At the time of the Han dynasty, the tu-hu Pan Ch'ao sent his subordinate officer Kan-ying as an envoy to that country; but the sailors who were going out to sea said, "that there was something about the sea which caused one to long for home; those who went out could not help being seized by melancholy feelings; if the Han envoy did not care for his parents, his wife, and his children, he might go." Ying could not take his passage. During the T'ai-k'ang period of the emperor Wu-ti [280-290 C.E.] their king sent an envoy to offer tribute.
From the Sung-shu, ch. 97 (written c. 500 C.E.), for 420-478 C.E.:
As regards Ta-ts'in [Roman Syria] and T'ien-chu [India], far out on the western ocean [Indian Ocean], we have to say that; although the envoys of the two Han dynasties [Chang Ch'ien, and Pan Ch'ao] have experienced the special difficulties of this road, yet traffic in merchandise has been effected, and goods have been sent out to the foreign tribes, the force of winds driving them far away across the waves of the sea. There are lofty ranges of hills quite different from those we know and a great variety of populous tribes having different names and bearing uncommon designations, they being of a class quite different from our own. All the precious things of land and water come from there, as well as the gems made of rhinoceros' horns and king-fishers' stones [chrysoprase], she-chu [serpent pearls] and asbestos cloth, there being innumerable varieties of these curiosities; and also the doctrine of the abstraction of mind in devotion to the shih-chu ["lord of the world" or "the Buddha"---here meaning "the Christ"] all this having caused navigation and trade to be extended to those parts.

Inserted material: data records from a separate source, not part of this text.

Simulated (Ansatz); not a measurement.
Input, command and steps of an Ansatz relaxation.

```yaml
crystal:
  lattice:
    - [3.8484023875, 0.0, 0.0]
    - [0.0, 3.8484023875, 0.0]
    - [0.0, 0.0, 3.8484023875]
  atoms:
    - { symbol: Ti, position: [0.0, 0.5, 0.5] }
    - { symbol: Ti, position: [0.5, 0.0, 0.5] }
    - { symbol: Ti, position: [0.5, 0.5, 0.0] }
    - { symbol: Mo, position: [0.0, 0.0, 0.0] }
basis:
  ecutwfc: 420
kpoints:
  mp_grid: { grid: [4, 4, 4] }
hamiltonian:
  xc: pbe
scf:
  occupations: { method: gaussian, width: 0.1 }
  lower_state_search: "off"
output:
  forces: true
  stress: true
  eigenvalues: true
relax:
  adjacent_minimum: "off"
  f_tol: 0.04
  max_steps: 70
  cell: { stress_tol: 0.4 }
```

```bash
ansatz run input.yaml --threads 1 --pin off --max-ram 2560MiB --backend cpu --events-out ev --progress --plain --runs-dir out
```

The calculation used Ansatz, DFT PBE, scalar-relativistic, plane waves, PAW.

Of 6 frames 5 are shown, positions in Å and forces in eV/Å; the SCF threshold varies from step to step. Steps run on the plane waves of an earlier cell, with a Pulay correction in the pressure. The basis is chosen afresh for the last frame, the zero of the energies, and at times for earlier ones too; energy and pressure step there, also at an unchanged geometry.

From the Liang-shu, ch. 54 (written c. 629 C.E.), for 502-556 C.E.:
In the west of it [viz., Chung T'ien-chu, or India] they carry on much trade by sea to Ta-ts'in [Roman Syria] and Ar-hsi [Arsacids, or Parthia], especially in articles of Ta-ts'in, such as all kinds of precious things, coral, amber, chin-pi [gold jadestone], chu-chi [a kind of pearl], lang-kan, Yu-chin [turmeric?] and storax. Storax is made by mixing and boiling the juice of various fragrant trees; it is not a natural product. It is further said that the inhabitants of Ta-ts'in gather the storax plant, squeeze its juice out, and thus make a balsam [hsiang-kao]; they then sell its dregs to the traders of other countries; it thus goes through many hands before reaching Zhongguo [China], and, when arriving here, is not so very fragrant. Yu-chin [turmeric ?] only comes from the country of Chi-pin [a country near the Persian gulf], etc., etc.
In the ninth year of the Yen-hsi period of Huan-ti of the Han dynasty [166 C.E.] the king of Ta-ts'in, An-tun [Marcus Aurelius Antoninus], sent an embassy with tribute from the frontier of Jih-nan [Annam]; during the Han period they have only once communicated with Zhongguo. The merchants of this country frequently visit Fu-nan [Siam] Jih-nan [Annam] and Chiao-chih [Cochin China]; but few of the inhabitants of these southern frontier states have come to Ta-ts'in. During the fifth year of the Huang-wu period of the reign of Sun-ch'uan [226 C.E.] a merchant of Ta-ts'in, whose name was Ts'in-lun, came to Chiao-chih [Cochin China]; the prefect [t'ai-shou] of Chiao-chih, Wu Miao, sent him to Sun-ch'uan [the Wu emperor], who asked him for a report on his native country and its people. Ts'in-lun prepared a statement, and replied. At the time Chu-ko K'o [Nephew to Chu-ko Liang, alias K'ung-ming] chastised Tan-yang [or Kiang-nan] and they had caught blackish colored dwarfs. When Ts'in-lun saw them he said that in Ta-ts'in these men are rarely seen. Sun-ch'uan then sent male and female dwarfs, ten of each, in charge of an officer, Liu Hsien of Hui-chi [a district in Chekiang], to accompany Ts'in-lun. Liu Hsien died on the road, whereupon Ts'in-lun returned direct to his native country.